SELINGUÉ, FEB. 24 – João Pedro Stédile is one of the main leaders of the Brazilian Landless Rural Workers Movement (MST in Portuguese), and a reference in the international peasant struggle. At Selingué, the village in countryside Mali where the World Forum for Food Sovereignty, or Nyéléni 2007 (http://www.nyeleni2007.org), is taking place, Stédile is among 600 delegates from 118 countries. With his usual clarity and modesty, he was in charge of presenting MST’s and other Brazilian movements’ contributions to the action plan and the final document that will result from the Nyéléni 2007 debates.
“I believe we have to incorporate as a principle in our struggle the concept that food cannot be a merchandise…, food has to be everyone’s right,” said Stédile at the plenary of the Agriculture and International Trade Negotiations thematic group.
He added that a second strategic definition must be “the struggle against water privatization, as water is a natural good, and cannot be claimed as private property.”
It can be expected, thus, that peasant movements and movements against water privatization all over the world will start to coordinate their respective struggles on a common basis, which Stédile called “the ideological critique of capitalism.” He added, “we must challenge the capitalist idea that everything is merchandise, or meant for profit.”
Regarding international agriculture trade, Stédile clarified, “we are not against trading agriculture products, but trade cannot be based on profit – it must be based on people’s needs.” Therefore, he added, the peasant struggle against negotiations at the World Trade Organization (WTO) must also consider that “multinationals and imperialist governments dominate the United Nations.”
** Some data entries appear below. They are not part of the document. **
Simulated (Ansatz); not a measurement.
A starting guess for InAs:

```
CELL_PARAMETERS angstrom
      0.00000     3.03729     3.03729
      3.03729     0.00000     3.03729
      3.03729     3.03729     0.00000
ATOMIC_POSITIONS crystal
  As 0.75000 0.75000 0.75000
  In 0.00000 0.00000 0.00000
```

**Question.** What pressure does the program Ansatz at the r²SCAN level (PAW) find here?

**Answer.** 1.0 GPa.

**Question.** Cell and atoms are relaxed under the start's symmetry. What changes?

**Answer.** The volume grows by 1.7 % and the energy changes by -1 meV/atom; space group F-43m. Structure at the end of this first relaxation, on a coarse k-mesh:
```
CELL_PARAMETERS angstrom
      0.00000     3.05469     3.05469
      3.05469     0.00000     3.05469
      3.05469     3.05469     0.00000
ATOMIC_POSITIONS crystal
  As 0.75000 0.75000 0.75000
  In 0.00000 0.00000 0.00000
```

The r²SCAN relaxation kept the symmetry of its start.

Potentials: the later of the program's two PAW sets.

“WTO, IMF, the World Bank, and all this international shit does not represent people’s interests,” declared the Brazilian peasant leader. “We have to fight for a new international order.”
As a final point, Stédile warned against the dramatic advancement of biofuel. “Capital wants to take foods from the people to feed the cars of Northern bourgeoisies. We have to fight this from the root, and that is that the world needs to change its transportation energy matrix. We must oppose individual transportation, and fight for collective transportation.”